As always, '80s music is there to get us through the hard times, and here's a list of some of the decade's finest winter-themed songs. Winter has always been one of Nature's most maligned seasons, hated for its extreme cold, occasional fury and general dreariness. But with the aid of '80s music, it's revealing to explore the many facets of the season, especially when it comes to mood changes hinging on the pursuit of warmth or the endurance of cold.
1. Paul Davis - "Cool Night"
This song serves as another one of my soft rock weak spots, a tune that I enjoy immensely despite the slick, edgeless production and its fixation on unreachable romantic ideals. Still, the concept of luring an estranged lover back into one's arms as a respite against winter's chill stands out as a fairly original one, and everything Davis does vocally and compositionally acts as a soothing salve for love's psychic wounds. I remember hearing this track often in 1982, when even before I hit puberty I had grasped the dull pain of romantic longing enough to have been struck distinctly by the melody and earnest sentiment. This is one I know I should feel guilty about liking, but instead I might be willing to get into a slap fight defending it.
2. REO Speedwagon - "Keep the Fire Burning"
Well, this song may not deal directly with winter, but it certainly does so metaphorically through the hearth-and-home reference in its title. A crackling fire to take the edge off the cold has long been an archetypal image suggesting safety, comfort and even romantic well-being. Here, songwriter Kevin Cronin may not break any particularly new ground, but he does match a nice melody with a consistent lyrical strand that goes perfectly with the band's arena rock sound. Sexual connotations within these lyrics remain subtle if they're even present at all, but the song's wholesomeness notwithstanding, its sentiment speaks to the joy and warmth (physical and otherwise) of a certain kind of close companionship.

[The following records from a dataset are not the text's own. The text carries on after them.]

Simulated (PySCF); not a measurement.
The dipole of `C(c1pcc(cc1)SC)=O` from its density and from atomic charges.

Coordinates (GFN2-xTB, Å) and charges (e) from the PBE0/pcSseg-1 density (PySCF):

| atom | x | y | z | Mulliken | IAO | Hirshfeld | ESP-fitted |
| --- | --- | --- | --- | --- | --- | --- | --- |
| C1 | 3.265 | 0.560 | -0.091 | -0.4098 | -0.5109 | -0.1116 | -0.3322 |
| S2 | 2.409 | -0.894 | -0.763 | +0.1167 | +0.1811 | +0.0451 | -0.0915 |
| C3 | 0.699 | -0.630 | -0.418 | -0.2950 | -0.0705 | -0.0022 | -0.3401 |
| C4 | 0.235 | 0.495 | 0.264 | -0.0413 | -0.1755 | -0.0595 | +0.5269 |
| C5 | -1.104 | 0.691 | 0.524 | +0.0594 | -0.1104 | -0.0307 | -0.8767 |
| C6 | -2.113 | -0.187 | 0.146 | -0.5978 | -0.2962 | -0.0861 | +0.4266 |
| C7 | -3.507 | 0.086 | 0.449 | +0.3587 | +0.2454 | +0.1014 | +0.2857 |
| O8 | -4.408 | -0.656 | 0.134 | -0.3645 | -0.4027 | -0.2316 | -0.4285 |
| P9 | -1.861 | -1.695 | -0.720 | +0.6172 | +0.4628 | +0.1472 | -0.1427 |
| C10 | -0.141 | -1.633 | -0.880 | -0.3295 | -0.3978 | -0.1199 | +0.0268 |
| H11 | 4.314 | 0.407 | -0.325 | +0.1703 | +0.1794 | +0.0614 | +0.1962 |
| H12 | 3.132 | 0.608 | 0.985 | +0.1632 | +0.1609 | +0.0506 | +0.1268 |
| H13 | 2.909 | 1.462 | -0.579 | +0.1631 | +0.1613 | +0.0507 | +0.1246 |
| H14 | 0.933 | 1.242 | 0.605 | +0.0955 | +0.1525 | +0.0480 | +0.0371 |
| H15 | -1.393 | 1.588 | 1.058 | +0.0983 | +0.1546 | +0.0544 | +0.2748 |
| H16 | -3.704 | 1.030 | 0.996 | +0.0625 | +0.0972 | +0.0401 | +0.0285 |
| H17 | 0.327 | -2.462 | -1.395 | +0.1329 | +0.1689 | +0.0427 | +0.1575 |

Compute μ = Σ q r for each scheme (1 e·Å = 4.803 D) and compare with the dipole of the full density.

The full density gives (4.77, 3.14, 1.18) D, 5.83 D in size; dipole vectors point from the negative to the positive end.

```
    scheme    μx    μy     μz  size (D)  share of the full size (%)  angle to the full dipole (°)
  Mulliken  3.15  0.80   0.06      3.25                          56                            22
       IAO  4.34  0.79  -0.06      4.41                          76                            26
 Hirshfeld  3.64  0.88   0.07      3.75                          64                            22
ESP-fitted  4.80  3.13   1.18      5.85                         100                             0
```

3. Metallica - "Trapped Under Ice"
If winter is definitely not your season in the sense that it makes you question the value of existence itself, you may gravitate toward this little ditty, an early Metallica exploration of fear and the deepest of human horrors. If you can get past the despair in James Hetfield's growling vocals and lyrics depicting a particularly unpleasant sort of confinement, then maybe you can view this song as a fairly good assessment of what it's like to live in the upper Midwest or Canadian plains in January. The unrelenting nature of winter in extreme climates must be difficult to endure and probably harbors some genuine depressive pitfalls, and this harrowing portrait of oppression and affliction seems authentic in every way.
4. The Replacements - "Skyway"
Speaking of the Midwest, Minneapolis' own Replacements probably know a thing or two about numbing cold simply by virtue of geographical origins. Even so, frontman Paul Westerberg takes an interesting angle on the topic by setting his protagonist's romantic longing against the titular connector bridges between buildings designed to protect urban dwellers from the elements. Ultimately, our hero is left out in the cold either literally or figuratively (if not both) as he watches the object of his affection take a path that fails to cross his own. The song also establishes the skyway as a place of warmth, whatever good that may do ("It's got bums when it's cold like any other place, it's warm up inside. Sittin' down and waitin' for a ride").
5. Bruce Cockburn - "The Coldest Night of the Year"
Although it never received a proper release during the era it was conceived, this undoubtedly stands as one of the Canadian songwriter's most effective, musically eclectic and moving compositions of his early-'80s career. Cockburn never seemed like an '80s artist even if some of his music seemed to fall into the wide net cast by new wave. As such, this tune sounds like it could have been released during nearly any decade of the rock era. That sense of timelessness becomes even stronger when applied to the precise and often interrelated topics of loneliness, depression and frigid nights that Cockburn covers here. But who better than a somber, contemplative Canadian to provide a memorable and emotional song predicated on cold weather?